The shared N-S core is unmistakable. The addition of the Pei (P/F) in “Sof,” a letter associated with ‘mouth’ and ‘breath,’ could be seen as the phonetic moment this infinite potential begins to express itself. This suggests that the ‘N-S’ root does not merely represent a source, but The Source itself, the ultimate, unnameable wellspring of reality, echoing across cultures, from the waters of Nun and the mountain of Nysa to the infinite void of Ein Sof.

The unknowable primordial source

The pattern of the primordial ‘N-W/S’ archetype is not a merely Western phenomenon. It finds one of its most powerful expressions in the very foundation of Chinese mythology with the goddess Nüwa (女媧).

Strikingly, her name carries the core consonantal root N-W, a direct phonetic echo of the Egyptian primordial abyss, Nun (N-W-N). While Nun was the passive, watery potential, Nüwa is that potential awakened into active, creative force.

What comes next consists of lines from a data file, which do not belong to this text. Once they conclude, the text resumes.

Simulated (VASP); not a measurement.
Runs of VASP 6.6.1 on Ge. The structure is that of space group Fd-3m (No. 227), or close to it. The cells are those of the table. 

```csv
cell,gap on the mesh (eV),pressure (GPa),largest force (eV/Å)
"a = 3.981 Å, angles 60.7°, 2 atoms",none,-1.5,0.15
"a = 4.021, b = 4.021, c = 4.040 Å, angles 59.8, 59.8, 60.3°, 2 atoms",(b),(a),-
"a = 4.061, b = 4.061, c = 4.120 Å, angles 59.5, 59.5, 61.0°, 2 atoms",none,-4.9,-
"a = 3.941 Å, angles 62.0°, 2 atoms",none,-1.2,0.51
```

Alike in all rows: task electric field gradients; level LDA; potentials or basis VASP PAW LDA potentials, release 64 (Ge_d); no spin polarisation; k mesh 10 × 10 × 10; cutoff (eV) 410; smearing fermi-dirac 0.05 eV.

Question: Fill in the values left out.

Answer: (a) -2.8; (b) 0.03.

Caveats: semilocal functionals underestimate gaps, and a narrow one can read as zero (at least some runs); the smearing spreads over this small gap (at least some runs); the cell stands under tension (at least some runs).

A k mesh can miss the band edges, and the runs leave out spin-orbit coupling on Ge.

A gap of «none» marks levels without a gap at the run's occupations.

As the mother and creator of all humanity, who shaped humans from yellow earth and mended the broken pillars of the sky, Nüwa embodies the archetype in its most profound aspect: the primordial source as the conscious, loving creator. She is not just the chaos before creation; she is the intelligence that brings order from it.

From the formless Nun to the formative Nysos, from the infinite Ein Sof to the creator Nüwa, the ‘N-W/S’ root reveals itself as a global linguistic signature for the ultimate source of reality.”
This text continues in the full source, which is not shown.